Visual investigation
Visual investigation takes place at the museum. It follows preset protocols and standards, involving macroscopy, technical photography and microscopy.
Until April 2012, the visual examination work space was located in a sculpture gallery. This was an asset in communicating the project to visitors, but eventually became a drawback. We ran out of space, and creating darkened conditions for technical photography was awkward. The work space therefore moved behind the scenes.
In 2021, the project was allocated a brand-new, much larger laboratory with new state of the art equipment.

When a sculpture enters the work space, its history and any earlier conservation treatment has been researched. Its present state of conservation is described and the piece is systematically photographed in natural (Tungsten) light, followed by technical imaging to reveal traces of polychromy: Ultra Violet Fluorescence (UVF), Infra Red Reflectography (IRR), Visible-Induced (infrared) Luminescence (VIL), and when relevant Multi-band reflectance (MBR). The photographic documentation and investigation is followed by microscopy. Traces of pigment found may then be indicated by non-invasive methods, primarily X-Ray Fluorescence spectrometry (XRF).

Analytical investigation
At this point, we may decide to turn to invasive methods. This involves removing pigment samples. Such samples are subjected to analyses which may be destructive, involving the loss of the sample, or non-destructive.

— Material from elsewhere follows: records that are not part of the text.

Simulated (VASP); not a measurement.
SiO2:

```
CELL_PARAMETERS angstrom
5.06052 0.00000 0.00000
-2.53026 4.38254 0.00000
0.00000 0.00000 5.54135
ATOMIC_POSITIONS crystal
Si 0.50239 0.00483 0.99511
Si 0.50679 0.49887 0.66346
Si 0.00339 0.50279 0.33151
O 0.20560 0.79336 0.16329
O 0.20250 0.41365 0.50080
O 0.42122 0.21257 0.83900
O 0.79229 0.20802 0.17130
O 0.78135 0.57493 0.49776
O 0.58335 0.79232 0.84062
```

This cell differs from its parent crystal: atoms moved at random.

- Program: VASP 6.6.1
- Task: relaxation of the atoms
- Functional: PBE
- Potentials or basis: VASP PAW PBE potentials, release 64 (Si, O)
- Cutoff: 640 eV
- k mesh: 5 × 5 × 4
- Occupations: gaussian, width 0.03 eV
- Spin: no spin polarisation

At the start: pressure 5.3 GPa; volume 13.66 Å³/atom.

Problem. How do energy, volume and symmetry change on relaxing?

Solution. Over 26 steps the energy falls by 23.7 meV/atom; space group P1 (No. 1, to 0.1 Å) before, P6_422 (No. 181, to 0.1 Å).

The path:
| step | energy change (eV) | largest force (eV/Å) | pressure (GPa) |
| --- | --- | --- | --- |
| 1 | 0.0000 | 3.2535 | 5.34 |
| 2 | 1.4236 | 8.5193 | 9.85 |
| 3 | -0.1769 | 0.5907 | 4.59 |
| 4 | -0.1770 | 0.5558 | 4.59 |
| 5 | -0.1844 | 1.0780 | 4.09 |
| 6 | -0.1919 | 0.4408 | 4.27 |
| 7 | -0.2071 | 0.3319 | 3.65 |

The external partners contribute staff time for a range of instrumental, analytical technologies for elemental pigment and colourant identification and characterization. The analyses carried out so far have included the use of the following: Scanning Electron Microscopy / Energy-Dispersive X-Ray spectroscopy (SEM/EDX) and Scanning Electron Microscopy / X-Ray Diffraction (SEM / XRD); Fourier Transform Infrared Spectroscopy (FTIR); Gas Chromatography – Mass Spectrometry (GC-MS); Liquid Chromotopgrahy – Mass Spectrometry (LC-MS); Raman Laser Spectroscopy; X-ray Fluorescence Spectroscopy (XRF; including portable XRF), and Inductively Coupled Plasma Mass Spectrometry (ICP-MS, for isotopic analysis).